House votes to handcuff Bush on war funds
The House of Representatives voted by 221 votes to 205 to release 43 billion dollars (32 billion euros) in emergency war funds, but told Bush he must show progress in Iraq in July, before collecting another 53 billion dollars in financing.
"This legislation ends the blank check for the president's war without end," Democratic House speaker Nancy Pelosi said.
Bush "has grown accustomed to the free hand on Iraq he had before January 4. Those days are over," she added.
The legislation now moves to the more closely divided Senate, where the split financing component appears unlikely to survive, lining up an intense round of legislative bartering over the bill Bush will be asked to sign.
The Democrat-led House had earlier rejected a largely symbolic bid by the majority party's anti-war block to get troops out of Iraq within six months of enactment.
Under-fire Bush earlier fought back hard, after Democrats gleefully pounced on signs of softening Republican backing for his last-ditch bid to surge nearly 30,000 more troops into war-scarred Iraq.
"I'll veto the bill if it is this haphazard, piecemeal funding, and I made that clear," he said after visiting the Defence Department.

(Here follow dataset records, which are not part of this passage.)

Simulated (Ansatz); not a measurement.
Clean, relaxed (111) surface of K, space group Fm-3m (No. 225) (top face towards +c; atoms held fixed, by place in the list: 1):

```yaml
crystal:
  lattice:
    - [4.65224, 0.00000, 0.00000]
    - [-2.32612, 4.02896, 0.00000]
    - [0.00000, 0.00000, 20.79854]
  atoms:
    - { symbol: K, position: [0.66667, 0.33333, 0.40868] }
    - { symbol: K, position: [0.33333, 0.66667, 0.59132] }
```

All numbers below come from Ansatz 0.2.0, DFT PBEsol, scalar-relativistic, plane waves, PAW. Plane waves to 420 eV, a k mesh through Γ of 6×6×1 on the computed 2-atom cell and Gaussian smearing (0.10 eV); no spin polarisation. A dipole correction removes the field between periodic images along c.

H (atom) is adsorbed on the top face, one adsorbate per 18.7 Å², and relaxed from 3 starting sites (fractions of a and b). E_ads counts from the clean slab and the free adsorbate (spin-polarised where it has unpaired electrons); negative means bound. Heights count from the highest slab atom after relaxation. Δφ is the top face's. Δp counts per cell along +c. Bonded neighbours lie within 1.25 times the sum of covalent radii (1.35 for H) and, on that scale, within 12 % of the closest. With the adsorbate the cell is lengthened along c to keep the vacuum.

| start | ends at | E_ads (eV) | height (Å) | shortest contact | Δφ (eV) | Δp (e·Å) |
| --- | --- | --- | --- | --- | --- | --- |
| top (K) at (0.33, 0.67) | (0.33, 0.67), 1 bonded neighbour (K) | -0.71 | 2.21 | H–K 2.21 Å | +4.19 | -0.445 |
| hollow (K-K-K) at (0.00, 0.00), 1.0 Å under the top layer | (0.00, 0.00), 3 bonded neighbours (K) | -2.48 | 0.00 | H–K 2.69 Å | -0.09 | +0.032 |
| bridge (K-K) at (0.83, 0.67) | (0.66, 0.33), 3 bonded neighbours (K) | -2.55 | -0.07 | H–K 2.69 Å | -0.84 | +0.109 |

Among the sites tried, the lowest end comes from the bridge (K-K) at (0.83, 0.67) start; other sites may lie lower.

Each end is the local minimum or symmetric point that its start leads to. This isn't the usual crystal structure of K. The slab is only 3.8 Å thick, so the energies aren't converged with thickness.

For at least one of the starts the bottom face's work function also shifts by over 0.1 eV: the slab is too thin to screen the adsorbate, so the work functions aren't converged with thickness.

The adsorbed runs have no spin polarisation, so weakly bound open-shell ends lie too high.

Even if Bush vetoes it, the measure sets out the House's bargaining position for the final war-funding bill, which must be worked out with the Senate and the White House. All parties hope to strike a deal on final terms by the end of May.
Bush wielded his veto for only the second time last week to strike down a bill tying war funding to a Democratic timeline to start bringing home 146,000 troops in Iraq in October, from a war which has killed 3,379 of their comrades.